Analysis shows that black women are still under-represented in IT, making up just under one percent of all IT workers. As a whole, according to 2020 Office for National Statistics figures, black people working in IT made up only 1.9% of the total IT UK specialist workforce.
The theme of Black History Month 2021 is 'Proud to be'. We spoke to two black women in tech about their careers.
Nicola Martin has over 20 years in tech and this year appeared in two of Computer Weekly's prestigious Most Influential Women in UK Tech 2021 lists. She was in the Top Ten Rising Stars list and made the long list as one of Computer Weekly's Top 50 Most Influential Women in UK Tech.
Nicola is passionate about increasing diversity and inclusion in software engineering. She is a committee team member for BCSWomen and the Special Interest Group in Software Testing (SIGiST). Nicola also mentors for the BCS and AFBE-UK. She is Head of Education and Mentorship for Women in Tech Global® UK.
For Black History Month 2021 she told Claire Penketh about her reaction to its theme of 'Proud to be'.
'I'm proud to be a black woman in the tech space, and that what I have to say about my work and diversity is now being heard. When I found out I was in Computer Weekly's Top Ten Rising Stars, I thought it was odd because I've been doing this for so long! But it's not always an award for people at the start of their careers. I've had to explain to friends and colleagues the award means the work I've done in this space is being finally recognised.

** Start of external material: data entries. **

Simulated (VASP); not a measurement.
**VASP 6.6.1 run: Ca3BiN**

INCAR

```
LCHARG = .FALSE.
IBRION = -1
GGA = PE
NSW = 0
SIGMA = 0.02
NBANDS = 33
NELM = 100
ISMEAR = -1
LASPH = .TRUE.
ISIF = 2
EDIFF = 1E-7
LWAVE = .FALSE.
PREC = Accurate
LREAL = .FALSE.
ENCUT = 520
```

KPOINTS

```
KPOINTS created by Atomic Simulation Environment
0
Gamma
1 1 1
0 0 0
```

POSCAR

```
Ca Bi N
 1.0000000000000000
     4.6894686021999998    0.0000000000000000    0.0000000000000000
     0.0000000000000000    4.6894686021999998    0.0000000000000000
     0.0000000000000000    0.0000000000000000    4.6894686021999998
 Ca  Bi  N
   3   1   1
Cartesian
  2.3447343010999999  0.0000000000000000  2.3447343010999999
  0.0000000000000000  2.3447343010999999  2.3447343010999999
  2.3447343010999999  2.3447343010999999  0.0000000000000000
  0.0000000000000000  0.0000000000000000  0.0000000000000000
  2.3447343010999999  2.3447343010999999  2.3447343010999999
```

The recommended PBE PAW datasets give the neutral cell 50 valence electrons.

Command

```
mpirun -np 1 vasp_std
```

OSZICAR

'Over the years, I've done a lot to help diversity, and specifically women in tech. But I never imagined I would be nominated for anything like this, and I never thought it would happen. It's pretty mind-blowing, and I've had loads of people congratulate me, which has been amazing.
'When I started in the industry, I realised how lonely it was to be a black person, especially as a woman. I might see other black people, but it was rare. At first, I just accepted it, thinking that was just how the IT industry was, but as time went on, I realised that it wasn't right and began to speak up. It makes me so happy to see groups working in this space that support and elevate Black and Minority ethnic women.
'Diversity is essential in tech because if you don't have diverse teams behind the products, you can't possibly meet the needs of your diverse customers.
'More has to be done to encourage more diversity and retain existing staff. If you can't get the numbers up, then that is a problem that needs addressing.
Learning from others
'One of the things I love is mentoring. I love both sharing my knowledge and learning from the people I'm mentoring.
'Unlike some stories I've heard as a mentor, I wouldn't say that my tech career has been problematic. I've been lucky, and my journey has been relatively easy. I've worked on some fantastic and challenging high-profile projects for the government, banking, education, and media.
Be part of something bigger, join the Chartered Institute for IT.
'I'm used to working in groups where I might be the only woman. I did a lot of contracting, and it gave me an extra layer of strength. However, I could have probably done more with my career earlier if I'd been in more permanent roles, but I believe I'm making up for it now.
'I'm proud when people say to me that I'm now an inspiration for them. I never considered myself to be that for anyone. I wonder if I had spoken up before, then maybe my recent recognition would have happened a lot earlier.'
Coding fascinated Buki Thompson from an early age, but she didn’t study it at university, nor through a digital apprenticeship. It was through music and art that she found her way into a career in tech. She told Claire Penketh her thoughts about the theme of Black History Month 2021, ‘Proud to be’.
‘I’m proud to be a systems engineer. My route into a career in tech was not conventional, but it reflects who and what I am. I studied psychology at university, and I was an artist who was also passionate about music. I learnt coding whilst playing around with the lay-out of my Myspace site. I didn’t know I was coding, but I loved creating something from the lines of code.
‘Any idea you have in your head you can turn it into something real. For instance, think about online shopping - you want something, you press a button, and it appears at your door!
Black women in tech
‘I realised there were very few women in tech, especially black woman. I wanted others to understand the passion that I have, and for them to learn digital skills too so that they could use code to make a website or create music.
‘I set up a Hip Hop group online to help others learn coding. Usually, it’s black people who listen to hip hop. I saw this as a unique selling point, a way to reach people who weren’t the usual type you see in the industry. If you think about it, writing music is a form of code. Someone once said to me that code is like poetry, which I thought was beautiful.
Coding Black Females
‘I decided to learn coding properly and took a series of intensive courses, giving up my day job in sales. Eventually this led to my current position as an experienced systems engineer at Principle One. I’m think there is more support now, because of groups like Coding Black Females, which campaigns for more black women in tech. I have become an ambassador for CBF and I want to see more women like me in middle and senior roles in IT. What once appeared to be impossible, is becoming a reality.’